RBA's stance confirmed by data

Written By Unknown on Selasa, 03 Juni 2014 | 13.39

THE Reserve Bank has confirmed it plans to keep interest rates steady, and the latest economic figures give no reason to suspect that plan will change in the near future.

In announcing the cash rate would be kept at its multi-decade low of 2.5 per cent, the central bank said the safest approach, the way the economy stands at the moment, "is likely to be a period of stability in interest rates".

That was much the same as the wording from every monthly announcement so far this year.

So was the rest of the statement, for that matter.

And economic figures released on Tuesday illustrate the reason for the RBA's fence-sitting.

One was the little-watched estimate of government spending.

It shows the government's direct contribution to economic activity - including investment in infrastructure and the cost of providing government services, which is mainly the cost of labour employed in the process.

Although public sector spending amounts to nearly one quarter of gross domestic product, it will add only 0.1 percentage points to GDP growth in the year to March.

And it will actually cut growth by 0.2 in the March quarter itself.

The rest of the economy will have to do the heavy lifting if economic growth is to be strong enough to stop unemployment from rising.
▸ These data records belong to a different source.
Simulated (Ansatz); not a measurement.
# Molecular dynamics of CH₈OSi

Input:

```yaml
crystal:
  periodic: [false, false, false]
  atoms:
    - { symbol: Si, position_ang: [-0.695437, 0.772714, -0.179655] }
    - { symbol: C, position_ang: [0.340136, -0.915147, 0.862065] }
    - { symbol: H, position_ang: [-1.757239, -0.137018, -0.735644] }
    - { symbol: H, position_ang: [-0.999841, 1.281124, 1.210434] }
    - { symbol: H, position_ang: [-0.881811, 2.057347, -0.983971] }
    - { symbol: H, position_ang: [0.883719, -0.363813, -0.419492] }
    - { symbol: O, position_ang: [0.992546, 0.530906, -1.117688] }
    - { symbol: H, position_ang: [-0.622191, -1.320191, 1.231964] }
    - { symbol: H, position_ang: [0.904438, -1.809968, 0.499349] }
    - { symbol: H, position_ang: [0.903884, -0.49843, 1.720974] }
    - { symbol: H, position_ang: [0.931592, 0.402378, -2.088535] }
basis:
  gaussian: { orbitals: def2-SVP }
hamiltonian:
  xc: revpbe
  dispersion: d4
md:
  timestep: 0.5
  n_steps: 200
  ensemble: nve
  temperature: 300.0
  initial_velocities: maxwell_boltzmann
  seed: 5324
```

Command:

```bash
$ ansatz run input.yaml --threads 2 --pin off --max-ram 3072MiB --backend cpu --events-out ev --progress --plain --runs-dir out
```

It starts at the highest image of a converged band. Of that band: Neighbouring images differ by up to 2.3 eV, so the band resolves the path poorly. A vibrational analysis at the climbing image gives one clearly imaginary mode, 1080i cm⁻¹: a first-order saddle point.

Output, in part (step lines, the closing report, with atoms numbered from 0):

A lot of the nation's hopes rest on the shoulders of the mining sector.

There was goods news on this front from foreign trade figures from the ABS on Tuesday.

There was faster export growth, driven by minerals, which means a boost to GDP.

And there was a fall in imports, meaning a bigger slice of spending goes into local production rather than production offshore.

Those trends in trade will add 1.4 percentage points to economic growth in the March quarter.

That's a lot considering the long-run average for quarterly GDP growth is about 0.8 per cent.

But it's not as positive as it seems.

For a start, a good chunk export growth was achieved by running down stocks of minerals - a negative fro growth - rather than increasing production.

And the mining sector is heading into the mining phase, which requires fewer workers, and out of the more labour-intensive investment phase.

On the other side of the trade account, declining imports is generally a sign of a weak economy, not a strong one.

In this case the fall in imports was the result of an ongoing slump in imports of capital goods, which are now down by 27 per cent from their peak just under two years ago.

There's no sign in the imports figures of a growth surge outside of mining.

And this is what the RBA has been faced with all year.

Economic growth, yes, but just not quite strong enough and no real sign that things are about to change.